Our continent and surrounding waters contain some of the world’s greatest deposits of oil and gas, literally oceans of it, while hundreds if not thousands of on- and offshore oil wells have been drilled and just capped, in order to create an artificial shortage.
Therefore, to protect the Common Good of this country, both in the present international hyperinflationary crisis, and to secure Australia’s future, the CitizensParty calls for the nationalisation of all our oil & gas deposits, together with our raw materials in general. We must establish an Australian National Resources Company (ANRC), to control, protect and develop our almost-unimaginable wealth in energy and raw materials, which is presently being looted by Rio Tinto, BHP Billiton, Shell, BP, etc.. The September 2008 issue of the New Citizen newspaper contains our full proposal for the ANRC. Here, we merely highlight crucial aspects respecting the so-called “oil crisis”.

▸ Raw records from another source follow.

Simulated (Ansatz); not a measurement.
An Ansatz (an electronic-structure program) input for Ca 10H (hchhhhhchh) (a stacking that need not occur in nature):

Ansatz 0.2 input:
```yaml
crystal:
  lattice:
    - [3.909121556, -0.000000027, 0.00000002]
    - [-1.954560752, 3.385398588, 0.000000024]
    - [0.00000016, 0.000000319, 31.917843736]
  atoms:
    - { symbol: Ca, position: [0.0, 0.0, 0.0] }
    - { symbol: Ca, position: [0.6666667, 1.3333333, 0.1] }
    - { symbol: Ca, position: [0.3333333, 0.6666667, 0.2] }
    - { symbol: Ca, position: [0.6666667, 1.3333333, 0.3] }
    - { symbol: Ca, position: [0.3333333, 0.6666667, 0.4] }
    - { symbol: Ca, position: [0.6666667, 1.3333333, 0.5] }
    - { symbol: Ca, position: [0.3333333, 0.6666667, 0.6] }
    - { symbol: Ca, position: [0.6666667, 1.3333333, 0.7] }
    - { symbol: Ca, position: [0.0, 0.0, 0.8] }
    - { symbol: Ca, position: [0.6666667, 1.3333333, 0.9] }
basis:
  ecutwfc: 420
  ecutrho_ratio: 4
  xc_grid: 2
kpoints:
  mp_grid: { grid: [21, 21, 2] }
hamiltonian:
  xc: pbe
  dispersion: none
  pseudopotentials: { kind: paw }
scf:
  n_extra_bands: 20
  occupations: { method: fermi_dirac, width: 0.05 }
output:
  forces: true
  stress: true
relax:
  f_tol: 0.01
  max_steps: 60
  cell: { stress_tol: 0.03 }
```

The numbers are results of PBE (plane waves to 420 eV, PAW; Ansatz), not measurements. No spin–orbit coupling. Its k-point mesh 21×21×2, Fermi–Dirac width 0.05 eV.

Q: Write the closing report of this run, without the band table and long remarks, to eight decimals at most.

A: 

- Oil can be, and is now being produced in this country for $5 per barrel. Here it is from the horse’s mouth, in a briefing given by Mike Yeager, Chief Executive of BHP Billiton’s Petroleum Sector on 7th May 2008: “We’re right now sitting at $5 [production price per barrel] ... That’s how we’re able to, to contribute these extraordinary returns and extraordinary margins to our corporation—something we’re very, very pleased with.”
Allowing for refining and distribution costs etc., and retail margin, a $5 per barrel production cost would translate into an approximate petrol/diesel cost of 25 cents per litre, before tax. As for excise taxes, their purpose is nominally to fund road maintenance; in reality, they are not only poured into General Revenue (and not mainly used for road maintenance), but are highly regressive, and therefore should be scrapped. Road maintenance, like other major infrastructure, should be funded out of a Capital Budget, as distinct from the Government’s annual Operating Budget.
While the Coalition/ALP governments provide hundreds of millions or billions in taxpayers funds to British or British-controlled companies to develop oil and gas fields, those governments demand almost nothing in return. Yeager: “In the deepwater Gulf of Mexico and in Western Australia, we pay very, very small royalties. We keep the majority of the barrels ourselves... So, we keep all the upside. If these barrels were in Algeria or some other place of the world, then you’d be sharing that upside with the Government.”
Numerous experts, such as Marita Bradshaw, Senior Petroleum Adviser to Geoscience Australia, and Belinda Robinson, Chief Executive of the Australian Petroleum Production & Exploration Association (APPEA), have repeatedly stated that Australia’s natural gas deposits are so huge that Australia could soon be the second or third largest producer of liquefied natural gas (LNG) in the world, “another Qatar”.
Putting aside that oil is often found along with natural gas, the AusGeo News observed in March 2005, regarding petroleum, “The continent and its marine jurisdiction are vastly underexplored; only 8000 wells have been drilled and many offshore basins have never been tested.” Surveying the state of Australia’s oil industry, The Australian reported on 14th April 2007, “In terms of offshore frontier basins [i.e. prospective oil fields] Australia has the largest spread and largest variety of any country in the world. There is little doubt that Australia has barely scratched the surface in terms of petroleum exploration.”
This crisis has been orchestrated, both by lack of government policy to develop oil and gas, and because hundreds or even thousands of oil wells which have been drilled, have been “cased and suspended”, as reported by dozens of individuals active in the industry and even partially by the government itself, as in Geoscience Australia’s 2006 report, “Oil and Gas Resources of Australia 2004”, among other sources.
Consider: In 1985, Australia produced 96% of all its crude oil needs through domestic production. Then, consider the following two reports, which document the devastating effects of this Australian government collusion with the British cartels in the ensuing years:
- The U.S. Department of Energy’s Energy Information Administration (EIA) reported that Australia’s “net oil imports in 2000 averaged only 65,000 bbl/d, or 7 percent of total consumption”, then hit 39% of total consumption by 2006 (362,200 bbl/d of 925,000 bbl/d), but “The Australian government expects petroleum import dependency to increase to around 80% in 2010.” (emphasis added)
- APPEA Chief Executive Belinda Robinson on 24th June 2008 reported that Australia actually had had a small net surplus of petroleum in 2000, but that went to “a deficit of about $13.7 billion in 2007”. Furthermore, she said, “Assuming no increase in refining capacity in Australia [which is entirely controlled by the oil cartel—ed.], that could blow out to $28 billion by 2017...” (emphasis added)
As Australians, we must decide: Will we continue as a typical, ever more immiserated British colony looted for its raw materials resources, or shall we become, at long last, a sovereign nation state securing the Common Good for all of its citizens?